In 1977 I saw a Penrose tiling on the cover of the January issue of the magazine, Scientific American, and read the corresponding article by Martin Gardner. This was the first announcement and description of Penrose Tiling in the popular press. This enhanced my conviction that a Penrose Tiling would be valuable artwork for Miami. I selected the Cartwheel version of the tiling because it was featured on the cover of Scientific American. Having made this decision, I proposed the Cartwheel design and my colors for the Bachelor courtyard to our math department chair, Elwood Bohn. We set up a meeting with President Shriver, Treasurer Lloyd Goggin, and colleagues from Alumni Development. At that meeting we decided to investigate possibilities. The cost of the project was estimated to be $10,000, and the Development Office found the funding to do the project. As far as I know, no specific donor was credited with this funding, so no donor’s name has been connected to the project.

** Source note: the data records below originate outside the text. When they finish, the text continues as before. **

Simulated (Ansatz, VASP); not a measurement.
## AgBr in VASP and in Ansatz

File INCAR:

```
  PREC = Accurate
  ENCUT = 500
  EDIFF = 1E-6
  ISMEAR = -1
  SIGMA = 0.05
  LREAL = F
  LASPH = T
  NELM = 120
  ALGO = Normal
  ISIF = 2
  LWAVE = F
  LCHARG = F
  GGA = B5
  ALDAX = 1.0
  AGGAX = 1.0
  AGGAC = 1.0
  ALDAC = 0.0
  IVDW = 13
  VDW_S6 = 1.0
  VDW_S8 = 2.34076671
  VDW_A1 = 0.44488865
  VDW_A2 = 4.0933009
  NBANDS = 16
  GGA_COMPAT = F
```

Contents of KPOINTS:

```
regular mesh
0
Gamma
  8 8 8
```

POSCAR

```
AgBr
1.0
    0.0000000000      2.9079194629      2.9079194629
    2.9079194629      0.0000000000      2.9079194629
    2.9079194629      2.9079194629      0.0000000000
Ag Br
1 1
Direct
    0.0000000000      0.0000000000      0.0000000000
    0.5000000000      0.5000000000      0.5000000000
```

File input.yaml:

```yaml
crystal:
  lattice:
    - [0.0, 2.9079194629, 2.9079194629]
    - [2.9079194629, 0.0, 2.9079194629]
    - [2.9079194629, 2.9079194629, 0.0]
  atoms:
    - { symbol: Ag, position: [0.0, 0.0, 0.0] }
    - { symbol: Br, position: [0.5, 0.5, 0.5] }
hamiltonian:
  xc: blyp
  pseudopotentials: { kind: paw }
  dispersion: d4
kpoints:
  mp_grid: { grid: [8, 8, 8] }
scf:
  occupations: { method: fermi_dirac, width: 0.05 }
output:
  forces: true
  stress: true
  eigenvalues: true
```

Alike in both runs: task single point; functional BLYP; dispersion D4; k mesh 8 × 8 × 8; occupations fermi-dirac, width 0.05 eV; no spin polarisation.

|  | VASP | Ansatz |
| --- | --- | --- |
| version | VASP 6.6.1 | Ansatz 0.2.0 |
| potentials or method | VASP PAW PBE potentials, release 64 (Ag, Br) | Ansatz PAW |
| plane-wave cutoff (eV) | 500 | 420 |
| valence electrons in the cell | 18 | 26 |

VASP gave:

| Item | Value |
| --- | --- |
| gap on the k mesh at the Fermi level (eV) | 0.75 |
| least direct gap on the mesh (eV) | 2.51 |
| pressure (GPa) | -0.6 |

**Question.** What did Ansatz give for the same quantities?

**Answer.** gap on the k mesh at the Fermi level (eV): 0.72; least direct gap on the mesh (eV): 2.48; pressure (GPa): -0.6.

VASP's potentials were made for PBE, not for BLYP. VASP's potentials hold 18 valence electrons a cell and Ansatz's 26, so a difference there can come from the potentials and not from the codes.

I planned my family's summer vacation making sure the tiling would not be started while I was gone. Unexpectedly, it was, and when I returned, I saw that the construction crew initiated the Cartwheel 90 degrees off the correct line of symmetry for the building. After negotiations and alternatives were explored (for example, rotating the entire building 90 degrees), the beginning construction was undone, and the project proceeded along the correct axis. Although they had to remove and rotate the forms one week into the construction process, the artisans constructing the tiling continued to be of good spirits.
When I retired, I left with the math department the information about the company that installed the tiling, the architect’s detailed drawing made from my sketches and the places around the world where chips of each of the four colors were mined. These may have been moved to the University Archives.
Those of us working to restore and relocate the Penrose Tiling have investigated various alternatives. Because the mathematics department is moving from Bachelor Hall, but not to a new building, there was little interest or opportunity of restoration regarding the Penrose Tiling among math faculty members. Other locations were discussed, such as under the Upham Arch (the math department may move to Upham), at the location of the new McVey Data Science Building, or on the grounds of the art museum. However, there was little interest in pursuing options. The University Architect declared the tiling unsalvageable, so at that point there was no hope of acquiring funds for its transfer, even though there were volunteers to contribute. Yet, unexplored questions remain as to whether the brass molding could have been dug out carefully and reused. Perhaps the terrazzo chips could be dug out, cleaned, and then poured into the saved molding. This could limit costs of restoration to labor while avoiding the cost of acquiring a new brass molding and terrazzo chips from around the word.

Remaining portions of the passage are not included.